‘Cruise is a very, very exciting sector with highly complex vessels,’ says DNV GL’s ceo of maritime, Knut Ørbeck-Nilssen.
He points to innovative technologies coming over the horizon such as dual-fuel LNG propulsion - as on the MHI-built AIDAprima, as well as the Mitsubishi Air Lubrication System, to reduce hull friction with a layer of air bubble, being introduced in the same vessel.
‘China is also a very interesting growth segment, where people will adapt to cruising easily,’ he adds. ‘We are already following our existing clients to China, growing our operational support activities through our Greater China Cruise Centre in Shanghai,’ established in 2015.
But when it comes to actual cruiseship construction in China there remain a lot of ‘logistical challenges’, he says, that mean it is not a priority for DNV GL at the moment.
In an article written last year, the class society listed some of those challenges as including cruiseship construction’s very long and highly diversified value chain, demand for enormous investments, and the need for top maritime and entertainment technologies.
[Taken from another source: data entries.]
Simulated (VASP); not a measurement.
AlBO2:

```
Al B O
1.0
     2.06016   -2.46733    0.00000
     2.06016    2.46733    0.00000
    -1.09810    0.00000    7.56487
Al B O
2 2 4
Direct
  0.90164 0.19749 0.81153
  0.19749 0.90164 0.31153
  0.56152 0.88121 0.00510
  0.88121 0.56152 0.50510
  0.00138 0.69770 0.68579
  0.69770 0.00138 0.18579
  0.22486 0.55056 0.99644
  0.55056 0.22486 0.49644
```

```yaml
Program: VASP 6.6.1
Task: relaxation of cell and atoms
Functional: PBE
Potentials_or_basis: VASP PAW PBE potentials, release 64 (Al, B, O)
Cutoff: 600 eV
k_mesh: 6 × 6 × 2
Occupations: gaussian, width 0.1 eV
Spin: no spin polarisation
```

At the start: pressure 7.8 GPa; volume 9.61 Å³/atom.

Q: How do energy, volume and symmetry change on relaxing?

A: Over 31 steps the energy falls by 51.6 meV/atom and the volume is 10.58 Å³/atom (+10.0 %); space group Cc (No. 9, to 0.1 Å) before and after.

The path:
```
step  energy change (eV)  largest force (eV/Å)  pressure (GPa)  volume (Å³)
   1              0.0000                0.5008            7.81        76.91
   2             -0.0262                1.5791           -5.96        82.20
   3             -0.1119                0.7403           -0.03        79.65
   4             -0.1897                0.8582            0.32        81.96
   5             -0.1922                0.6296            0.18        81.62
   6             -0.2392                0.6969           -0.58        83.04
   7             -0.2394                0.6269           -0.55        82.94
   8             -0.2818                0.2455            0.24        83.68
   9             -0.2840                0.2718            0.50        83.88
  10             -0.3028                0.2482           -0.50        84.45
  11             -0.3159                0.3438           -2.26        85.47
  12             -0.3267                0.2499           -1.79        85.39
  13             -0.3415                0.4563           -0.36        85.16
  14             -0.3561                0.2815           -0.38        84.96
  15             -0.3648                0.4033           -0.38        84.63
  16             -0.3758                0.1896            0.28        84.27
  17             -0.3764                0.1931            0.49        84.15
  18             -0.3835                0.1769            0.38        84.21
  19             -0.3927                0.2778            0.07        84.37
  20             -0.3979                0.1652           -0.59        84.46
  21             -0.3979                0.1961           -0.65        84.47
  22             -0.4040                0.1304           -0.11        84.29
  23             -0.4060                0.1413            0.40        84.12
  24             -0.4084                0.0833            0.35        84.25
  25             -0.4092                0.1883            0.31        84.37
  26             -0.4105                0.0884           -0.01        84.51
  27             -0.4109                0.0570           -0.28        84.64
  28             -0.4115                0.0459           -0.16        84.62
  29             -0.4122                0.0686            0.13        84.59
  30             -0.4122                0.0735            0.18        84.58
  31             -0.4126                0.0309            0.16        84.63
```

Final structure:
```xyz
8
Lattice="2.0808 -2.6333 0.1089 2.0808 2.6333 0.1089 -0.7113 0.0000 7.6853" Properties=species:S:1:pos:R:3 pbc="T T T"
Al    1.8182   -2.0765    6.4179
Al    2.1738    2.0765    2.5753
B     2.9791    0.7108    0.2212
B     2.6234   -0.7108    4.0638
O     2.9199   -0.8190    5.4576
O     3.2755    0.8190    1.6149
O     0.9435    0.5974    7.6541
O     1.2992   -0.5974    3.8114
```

One development that Ørbeck-Nilssen can foresee in the near future, however, is cruise vessels being built in China for the domestic market. He also suggests a ‘two tier’ market may emerge, with richer Chinese preferring to travel with international cruise lines while others sailed aboard Chinese-operated and -built (and presumably –classed) ships.
Besides, DNV GL finds itself in the fortunate position of being ‘very happy that we managed to secure the largest share of cruise newbuildings last year,’ he concludes, ‘and that will keep us busy in European yards in coming years.’